An Assessment of Intrusion Detection using Machine Learning on Traffic
Statistical Data
Abstract
Detecting Zero-Day intrusions has been the goal of Cybersecurity,
especially intrusion detection for a long time. Machine learning is
believed to be the promising methodology to solve that problem, numerous
models have been proposed but a practical solution is still yet to come,
mainly due to the limitation caused by the out-of-date open datasets
available. In this paper, we propose an approach for Zero-Day intrusion
detection based on machine learning, using flow-based statistical data
generated by CICFlowMeter as training dataset. The machine learning
classification model used is selected from eight most popular
classification models, based on their cross validation results, in terms
of precision, recall, F1 value, area under curve (AUC) and time
overhead. Finally, the proposed system is tested on the testing dataset.

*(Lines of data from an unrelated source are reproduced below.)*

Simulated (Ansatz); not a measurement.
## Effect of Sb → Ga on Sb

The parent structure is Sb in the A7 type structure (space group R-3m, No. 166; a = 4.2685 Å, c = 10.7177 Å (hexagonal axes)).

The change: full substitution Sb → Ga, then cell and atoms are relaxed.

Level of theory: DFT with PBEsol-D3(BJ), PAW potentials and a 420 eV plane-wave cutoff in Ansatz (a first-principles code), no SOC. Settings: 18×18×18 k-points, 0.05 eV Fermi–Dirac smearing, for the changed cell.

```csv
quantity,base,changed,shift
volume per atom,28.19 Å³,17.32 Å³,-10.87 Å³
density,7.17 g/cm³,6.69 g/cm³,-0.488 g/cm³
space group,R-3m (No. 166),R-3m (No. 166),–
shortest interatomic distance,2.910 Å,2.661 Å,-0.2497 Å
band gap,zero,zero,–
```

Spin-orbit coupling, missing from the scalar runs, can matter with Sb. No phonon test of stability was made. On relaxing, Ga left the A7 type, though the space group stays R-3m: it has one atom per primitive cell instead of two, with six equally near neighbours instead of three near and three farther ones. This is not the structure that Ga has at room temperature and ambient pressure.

To evaluate the feasibility and efficiency of tested models, the testing
datasets are designed to contain novel types of intrusions (intrusions
have not been trained during the training process). The normal data in
the datasets are generated from real life traffic flows generated from
daily use. Promising results have been received with the accuracy as
high as almost 100%, false positive rate as low as nearly 0%, and with
a reasonable time overhead. We argue that with the proper selected flow
based statistical data, certain machine learning models such as MLP
classifier, Quadratic discriminant analysis, K-Neighbor classifier have
satisfying performance in detecting Zero-Day attacks.